• Working Movement

    David Greenberg12/29/2021 at 15:25 0 comments

    Ellie now can move properly, after working with Robotshop to debug the usage of the LSS servos.

    Here she is with her ribs on--each rib has 29-32 RGB controllable LEDs. Also, you can see her janky v0 head--just a Lattepanda Alpha, Realsense D435i camera, and a battery pack zip-tied on board. The wide-angle lens hides that she's almost a meter long uncurled.

    Here she is moving at last. The gait is a Central Pattern Generator, based on one used in Amphibot II: https://www.researchgate.net/publication/40755126_AmphiBot_II_An_Amphibious_Snake_Robot_that_Crawls_and_Swims_using_a_Central_Pattern_Generator . Although we don't have proper movement yet, I believe this is a function of the floor & wheel design--the wheels and tire mounts will need further iterations.

    I then tried increasing the gait frequency to 25 Hz, which certainly helped with the jitteriness/audible annoying noise.

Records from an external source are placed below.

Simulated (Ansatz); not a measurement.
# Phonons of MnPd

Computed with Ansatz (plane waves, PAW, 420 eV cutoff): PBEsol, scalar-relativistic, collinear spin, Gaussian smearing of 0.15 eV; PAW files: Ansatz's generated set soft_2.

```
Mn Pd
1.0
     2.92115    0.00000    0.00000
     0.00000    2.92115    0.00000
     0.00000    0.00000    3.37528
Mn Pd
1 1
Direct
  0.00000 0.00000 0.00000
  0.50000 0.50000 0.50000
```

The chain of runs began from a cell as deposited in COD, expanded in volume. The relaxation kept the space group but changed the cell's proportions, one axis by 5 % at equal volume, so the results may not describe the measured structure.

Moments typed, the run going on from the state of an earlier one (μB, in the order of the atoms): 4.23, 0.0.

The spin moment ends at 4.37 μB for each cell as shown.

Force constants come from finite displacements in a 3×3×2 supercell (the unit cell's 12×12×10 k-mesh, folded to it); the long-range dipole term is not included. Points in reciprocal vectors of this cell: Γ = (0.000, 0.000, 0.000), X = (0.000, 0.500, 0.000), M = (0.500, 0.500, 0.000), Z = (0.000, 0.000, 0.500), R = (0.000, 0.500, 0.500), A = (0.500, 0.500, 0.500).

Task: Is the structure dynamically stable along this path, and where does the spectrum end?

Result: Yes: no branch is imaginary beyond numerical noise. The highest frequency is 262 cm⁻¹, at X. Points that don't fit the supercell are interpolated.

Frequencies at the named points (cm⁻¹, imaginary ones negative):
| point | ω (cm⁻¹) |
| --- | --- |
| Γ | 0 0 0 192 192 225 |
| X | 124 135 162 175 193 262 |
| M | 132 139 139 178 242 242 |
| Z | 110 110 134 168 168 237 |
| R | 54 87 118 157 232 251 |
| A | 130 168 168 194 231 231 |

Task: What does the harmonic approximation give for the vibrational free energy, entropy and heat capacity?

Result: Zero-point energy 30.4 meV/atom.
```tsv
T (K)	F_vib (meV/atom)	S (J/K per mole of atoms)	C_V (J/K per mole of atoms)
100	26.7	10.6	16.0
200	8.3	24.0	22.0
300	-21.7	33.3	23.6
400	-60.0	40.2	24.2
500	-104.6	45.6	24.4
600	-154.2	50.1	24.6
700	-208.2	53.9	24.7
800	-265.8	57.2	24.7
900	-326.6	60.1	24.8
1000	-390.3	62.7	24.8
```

    Now that the basic motion controls all seem to be working, there's lots of work to be done in finding workable gait parameters. The CPG equations/software has several parameters:

    - `h`, the differential equation solver step size

    - `a`, which I'm not sure how it's chosen (see the paper)

    - `w`, the oscillator coupling coefficient

    - `v`, the CPG frequency

    - `delta_phi`, the number of sine wave periods within a body segment

    - `A`, the amplitude of the gait

    - `servo_update`, the update rate of positions to servos

    - the servo parameters, such as gain, stiffness, speed, acceleration, etc

    - the spine vertical angle, to have Ellie "press" herself into the floor to improve traction/wheel contact

    Ellie got tired after all that hard work, and one pushrod even came undone completely. Now that the movements are working, I can proceed with applying loctite to all of the pushrod connections (which I had delayed in case I needed to do major maintenance).

    In the above photo, you can also see the tires, which are simple TPU parts press-fitted onto tiny 603ZZ bearings. The tires slip to the side and rub against the support struts, which is also negatively impacting Ellie's isotropic friction. Please leave a comment if you have suggestions of ways to improve the wheels!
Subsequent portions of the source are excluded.